[Grace-core] some thoughts on structural types & pattern matching

Andrew P. Black black at cs.pdx.edu
Thu Sep 8 14:48:54 PDT 2011


On 30 Aug 2011, at 5:53, James Noble wrote:

> Hi all
> 
> there's a good discussion going on between John, Kim & I on the blog:
> 
> http://gracelang.org/applications/2011/08/18/from-lancaster-to-portland/#comments
> 
> The issue is - I think - given we have structural types, how do they work with
> pattern matching. For example, in minigrace, the types structural types 
> of AST nodes for variables and constant definitions turn out to be the same*, 
> so pattern matching cannot distinguish between them.
> 

I would ask: are they really the same?  I would have expected, for example, that a variable would have a method to generate an assignment to that variable, whereas a constant would not.  So, if the type are the same, the programmer should stop and think: are these really two different implementation of the SAME type,a re are they different types, and if so, what, abstractly, is the difference?
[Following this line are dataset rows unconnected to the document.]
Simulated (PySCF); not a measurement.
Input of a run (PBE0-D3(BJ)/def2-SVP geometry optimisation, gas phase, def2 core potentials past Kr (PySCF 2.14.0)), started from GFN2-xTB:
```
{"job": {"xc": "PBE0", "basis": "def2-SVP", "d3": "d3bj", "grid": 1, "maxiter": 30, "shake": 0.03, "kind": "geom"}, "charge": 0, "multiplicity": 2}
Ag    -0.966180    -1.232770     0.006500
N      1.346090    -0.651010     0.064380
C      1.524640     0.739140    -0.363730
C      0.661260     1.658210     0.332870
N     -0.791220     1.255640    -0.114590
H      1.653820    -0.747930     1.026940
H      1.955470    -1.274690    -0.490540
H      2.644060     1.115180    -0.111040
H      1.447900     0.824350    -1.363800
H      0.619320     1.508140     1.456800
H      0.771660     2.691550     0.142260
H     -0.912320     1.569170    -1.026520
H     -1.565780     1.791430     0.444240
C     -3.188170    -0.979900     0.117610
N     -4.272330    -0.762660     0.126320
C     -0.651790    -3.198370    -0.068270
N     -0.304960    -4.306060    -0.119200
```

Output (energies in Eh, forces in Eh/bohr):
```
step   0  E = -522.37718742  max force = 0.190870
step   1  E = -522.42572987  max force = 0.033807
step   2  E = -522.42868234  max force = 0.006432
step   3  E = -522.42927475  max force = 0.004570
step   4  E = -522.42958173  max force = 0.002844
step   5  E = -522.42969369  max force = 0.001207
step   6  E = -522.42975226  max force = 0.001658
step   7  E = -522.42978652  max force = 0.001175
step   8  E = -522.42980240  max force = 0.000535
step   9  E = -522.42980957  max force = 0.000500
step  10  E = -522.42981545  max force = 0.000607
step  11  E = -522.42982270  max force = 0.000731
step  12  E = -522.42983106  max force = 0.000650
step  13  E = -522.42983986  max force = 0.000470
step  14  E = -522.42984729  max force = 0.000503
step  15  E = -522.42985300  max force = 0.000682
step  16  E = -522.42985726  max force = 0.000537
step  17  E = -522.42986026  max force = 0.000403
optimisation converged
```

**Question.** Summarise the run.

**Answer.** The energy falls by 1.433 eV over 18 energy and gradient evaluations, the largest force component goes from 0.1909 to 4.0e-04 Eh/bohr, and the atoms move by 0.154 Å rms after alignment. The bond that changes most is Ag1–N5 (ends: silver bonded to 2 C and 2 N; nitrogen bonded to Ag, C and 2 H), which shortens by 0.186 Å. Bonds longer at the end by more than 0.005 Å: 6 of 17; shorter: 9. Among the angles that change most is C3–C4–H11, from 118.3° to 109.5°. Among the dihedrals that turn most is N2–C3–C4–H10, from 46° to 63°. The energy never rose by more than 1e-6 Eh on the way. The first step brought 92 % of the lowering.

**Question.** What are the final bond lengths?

This discussion further convinces me that typecase is a bad idea in an OO Language.

> 
> I've also been wondering about a  related issue - the rhetoric that "types do not affect
> the execution of a correct program" isn't true when pattern matching is involved:
> erasing types from patterns means they no longer match.   What should we do 
> about this?
> 
> One option is to think about the ontology of Grace - as in the diagram below:
> 
> 
> types (Cat, Set)				generic types (Set[Cat])
> 
> ----------------------------------------------------------------
> 
> classes (CatImplementation)    generic classes (LinkedHashSet[T])? 
> 
> methods						generic methods
> 
> objects   					(generic objects - only implicit parameterisation
> 							via formal arguments in surrounding scope**)
> 
> blocks    						(blocks  objects - only implicit parameterisation
> 							via formal arguments in surrounding scope**)
> 
> Types (above the line) could simply be annotations: they shouldn't
> affect runtime behaviour of correct programs.
> Runtime objects (below the line) obviously have to exist at runtime.
> All of these entities can either be generic, or not: although objects and 
> blocks can only be made generic by being nested inside a generic
> class or method. 
> 
> Where does that leave us?   Well one option would be that since "patterns"
> in pattern matching *do* affect they runtime behavior of correct programs,
> they shouldn't be types.  Presumably the would rather be (generic) classes.
> This at least parallels methods - the particular method that is invoked
> obviously depends on the receiver object (more or less on that object's class ---
> although in Gracemobjects from Object literals don't really have a class).
> 
> Another option is to say that, well, pattern matching is done on "patterns" -
> patterns would presumably be another element of the ontology, "below the line".
> Perhaps types could be a subclass of patterns, so that (reified) types could be
> used as patterns - but there could also be other kinds of patterns.   Since the
> types were "patterns" we'd claim they didn't break the rule about execution not
> depending on types. 
> 
> There is still the problem of ensuring matching can discriminate as finely as 
> programmers will expect, however, which leads us back to brands or nominal types.
> 
> Newspeak has an interesting twist on this: haitss patterns are based on messages, 
> (method requests)  rather than classes - a pattern checks whether an object implements
> a particular _message_ (method) and uses that message to destructure the object 
> being matched (Newspeak's full protocol is rather complex).   The key point here is
> that these methods seem to act more or less as brands - each class carefully needs
> to implement a different matching method - although the overall typing remains 
> structural. 

This is one of the reasons that I have been opposed to typecase.  You appeased me by saying that typecase would be defined in terms of message sends.
If that is the case, then I don't see how it can do anything that could not be done by message send.  Is it no longer the case that case is defined in terms of message-send?

Note, however, that once a program sends a reflexive message, all bets are off.  The result of the program can depend on the presence or value of any annotation, or on the name of any variable, or on many other things that change the structure of a program.  That's why it's so important to distinguish reflexive and non-reflexive messages.  

Being able to trap Message not understood errors is one kind of reflection.  Being able to ask whether or not a message will be understood is another.  Typecase does the latter, does it not?